Tuesday 5 Jan, 2010

This blog is actually a day delayed due to the internet blow up experienced in the USA Zone yesterday. There was much crashing and bashing as the digital electronic information age came to a grinding halt. I am not sure how we survived without Wikipedia (motto: Don’t let the facts get in the way of a good story) for a day.

The decade has gone.

I have been reading a few interesting jots and jottings about what the last decade was all about, and two descriptions have stuck with me.

One, that it was the Decade of the Amateur. That the internet and Reality TV introduced the world to people that previously had no way of projecting themselves. This resulted in the masses choosing to read unknown bloggers rather than the NY Times and choosing to watch home made YouTube videos rather than a BBC drama.

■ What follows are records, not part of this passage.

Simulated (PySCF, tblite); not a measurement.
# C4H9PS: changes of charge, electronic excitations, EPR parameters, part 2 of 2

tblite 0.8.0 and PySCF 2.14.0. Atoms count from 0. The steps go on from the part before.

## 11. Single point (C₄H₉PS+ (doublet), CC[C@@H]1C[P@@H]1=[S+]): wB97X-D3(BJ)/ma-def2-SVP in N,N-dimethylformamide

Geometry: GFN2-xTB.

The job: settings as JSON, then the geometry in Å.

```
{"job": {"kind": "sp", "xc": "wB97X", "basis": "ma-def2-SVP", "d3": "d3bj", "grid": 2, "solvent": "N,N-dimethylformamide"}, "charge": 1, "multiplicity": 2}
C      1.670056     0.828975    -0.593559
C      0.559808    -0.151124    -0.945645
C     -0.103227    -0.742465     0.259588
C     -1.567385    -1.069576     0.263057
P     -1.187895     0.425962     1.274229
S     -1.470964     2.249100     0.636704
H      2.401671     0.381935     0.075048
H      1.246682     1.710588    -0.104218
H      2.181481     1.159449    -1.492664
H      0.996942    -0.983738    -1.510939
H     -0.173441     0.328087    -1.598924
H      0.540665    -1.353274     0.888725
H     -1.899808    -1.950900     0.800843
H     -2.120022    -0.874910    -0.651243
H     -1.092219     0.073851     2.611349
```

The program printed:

The decade started with Big Brother, a show about ordinary people around doing nothing, and ended with X Factor, a show about ordinary people doing something.

In the advertising industry this ‘power to the people’ manifested itself with companies / brands indulging in a spot of DIY using Getty, iMovie, Facebook, Blogs and such.

Two, that it was the Decade of Insecurity. Which is a shame as the Noughties started with the cold war nicely wrapped up in a history book, the world seemed happy in the sole stewardship of the US and prosperity was providing tasty middle classness and flat screens to all.

Then in 2000 the dotcoms went bang, a year later the Twin Towers (capitalism and democracy) crashed down and for the rest of the decade we all had to take our shoes off at airports and protect our computers from 14 year old hackers. Does anyone remember the 80′s TV show ‘Hackers’? It seemed like a cool thing to do, ride your BMX bike during the day and hack bad guys at night.

And we ended the decade even more insecure; “thanks” to any bankers out there.